Kipushi ‘rebirth’ to cost $382m

Top image :
Kipushi’s recently-installed 1085 tonnes-per-hour underground jaw crusher.
Ivanhoe, Gecamines frame deal to develop rich DRC zinc mine

Canada’s Ivanhoe Mines and Democratic Republic of Congo Government-owned Gécamines say they are finalising a development and financing plan for the rich, deep Kipushi zinc mine after framing a new joint venture agreement and releasing results of a feasibility study highlighting strong economics at current metal prices.

The FS estimates a further US$382 million of pre-production capital is required to advance the proposed 800,000 tonnes per annum underground mine and new concentrator. Mining is to focus on the Big Zinc deposit below about 1200m vertical depth.

Extensive surface and underground infrastructure has already been established by Ivanhoe since it bought into Kipushi in 2011. The mine is said to be about two years away from commercial production, post a final decision to proceed.

Kipushi, near the village of the same name in southern DRC, started life as a high-grade surface copper mine in 1924 before transitioning into Africa’s richest underground copper, zinc and germanium mine. It reportedly produced 6.6 million tonnes of zinc and 4 million tonnes of copper from 60 million tonnes of ore grading 11% zinc and about 7% copper up until its closure in 1993.

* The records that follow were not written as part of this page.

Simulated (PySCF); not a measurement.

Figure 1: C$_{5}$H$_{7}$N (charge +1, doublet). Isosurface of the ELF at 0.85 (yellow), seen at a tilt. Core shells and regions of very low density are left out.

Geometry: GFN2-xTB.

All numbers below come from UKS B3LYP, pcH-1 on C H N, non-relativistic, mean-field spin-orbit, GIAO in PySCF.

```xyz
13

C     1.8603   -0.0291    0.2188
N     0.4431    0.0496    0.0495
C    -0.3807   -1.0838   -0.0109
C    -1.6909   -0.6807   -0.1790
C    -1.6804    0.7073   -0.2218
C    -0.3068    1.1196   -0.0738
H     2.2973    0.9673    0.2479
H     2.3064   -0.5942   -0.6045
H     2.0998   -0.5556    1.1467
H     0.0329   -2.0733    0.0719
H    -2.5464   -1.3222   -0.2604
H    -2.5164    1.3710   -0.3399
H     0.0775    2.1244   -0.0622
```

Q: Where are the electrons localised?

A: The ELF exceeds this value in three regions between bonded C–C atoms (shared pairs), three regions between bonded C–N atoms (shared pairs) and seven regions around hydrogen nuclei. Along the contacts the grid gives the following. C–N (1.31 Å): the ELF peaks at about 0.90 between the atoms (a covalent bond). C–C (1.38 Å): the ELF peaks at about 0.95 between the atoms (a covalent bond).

Mining previously went down to about 1220m depth. A modern 8m-diameter, 1.8 million tonnes per annum production shaft and hoisting gear is part of the rebuild already in place at Kipushi, which is to be owned 62% by Ivanhoe and 38% by Gécamines under their redevelopment agreement.

Decline development has also been completed between about 800m and 1330m depth.

Ivanhoe’s FS outlines average zinc production of 240,000t a year for 14 years with the average mined zinc grade of 32% making it the world’s highest-grade producer “by some margin”.

The company says metallurgical testwork conducted during the 2022 FS program demonstrated the Kipushi flowsheet could be optimised to maximise zinc output by means of a dense media separation and mill-float circuit. “A bulk sulphide flotation circuit is considered for its simplicity in terms of reagent suite, reagents handling, and cost savings – producing a superior consistent performance when compared to the differential flotation circuit during the PFS phase,” Ivanhoe said.

“Overall zinc recovery of approximately 96% was achieved at a concentrate grading 54.8% zinc during the 2022 FS, compared to 90% zinc recovery and 59% zinc concentrate grade in the PFS.

“[The] life-of-mine average C1 cash cost of US65c/pound of zinc is expected to rank Kipushi, once in production, in the second quartile of the cash cost curve for zinc producers globally.”

A long-term zinc price of US$1.20/lb gives the proposed project an after-tax internal rate of return (IRR) of 40.9% and US$941 million net present value (NPV) at an 8% real discount rate. At the current spot zinc price (circa-US$1.67/lb) the after-tax NPV balloons out to US$2286 million and the IRR goes to 73.5% with project payback taking only 1.4 years.

After 12Mt has been mined and processed at Kipushi, Ivanhoe and Gécamines will switch to 20% and 80% ownership, respectively. The latest reserve total for the project is 10.81Mt at 31.9% zinc for 3,445,000t contained zinc.